Malaysia, like Hong Kong and Singapore, does not currently have a mandatory data breach notification requirement. However, times are changing and a number of countries in Asia Pacific have recently announced plans to tighten their data protection laws.
In February of this year Australia passed its Privacy Amendment Notifiable Data Breaches Act 2017, creating a mandatory notification regime. Due to be implemented on 22 February 2018, the law will require organisations to notify data subjects and the Office of the Australian Information Commissioner (OAIC) in the event of a data breach.
Australia is one of the largest markets in Asia Pacific to introduce mandatory data breach reporting rules, but it is by no means alone in this regard. South Korea, Taiwan, Indonesia and the Philippines already have data breach notification requirements, while Japan and China are moving in a similar direction.
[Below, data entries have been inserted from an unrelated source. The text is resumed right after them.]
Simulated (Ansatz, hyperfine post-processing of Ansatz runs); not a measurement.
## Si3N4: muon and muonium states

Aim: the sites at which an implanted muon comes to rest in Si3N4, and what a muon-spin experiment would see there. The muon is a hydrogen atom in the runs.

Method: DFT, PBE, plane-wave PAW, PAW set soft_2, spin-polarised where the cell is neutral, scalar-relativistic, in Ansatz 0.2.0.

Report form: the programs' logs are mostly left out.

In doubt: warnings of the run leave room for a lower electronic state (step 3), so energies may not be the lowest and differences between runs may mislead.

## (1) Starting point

China has been strengthening its cyber security laws in recent years, and the country’s data protection laws recently took a significant leap forward with the Cyber Security Law (CSL). Under the CSL, which came into effect on 1 June 2017, network operators are required to promptly inform the regulator and data subjects if their personal information is disclosed.
Hong Kong and Singapore have not yet gone the route of mandatory notification requirements, although they do have voluntary breach notification regimes. Singapore, however, recently consulted on a cyber security bill that would require infrastructure operators, including banks, telecoms and energy companies to report breaches to the regulator as soon as they are discovered.
Japan also does not yet require companies to notify individuals of a data breach, but the country has taken steps this year to increase protections for its citizens’ data, better aligning its rules with the EU’s General Data Protection Regulations (GDPR).
Changes to Japan’s Personal Information Protection Act (PIPA) in May, for example, added processing rules and a requirement to appoint a data protection officer. Also, like the GDPR, the amended PIPA introduced restrictions on the cross-border transfer of personal data.
The new rules require companies to seek permission from data owners before transferring data to foreign countries, although there is an exemption for transfers to countries regarded as having adequate data protection laws in place.
Such an agreement may soon exist between the EU and Japan. In July, the European Commission and Japan issued a joint statement confirming that an adequacy decision on international data transfers is expected in early 2018. The statement said that recent reforms of their respective privacy legislation have further increased the convergence between their two systems.
Although Asia has not seen the same frequency of large data breaches as the US, awareness of cyber risk and interest in cyber insurance has been growing in recent years.
A number of Asian companies are now purchasing cyber insurance, and JLT in Asia has experienced a rise in enquiries from Asian companies. This is a reflection of increasing data protection rules, leading to growing board-level awareness of cyber risk.
Demand is also being driven by the international nature of some Asian businesses, which are exposed to more stringent data protection rules in the US and EU. Asian companies are increasingly required to purchase cyber insurance under contractual requirements with customers and business partners.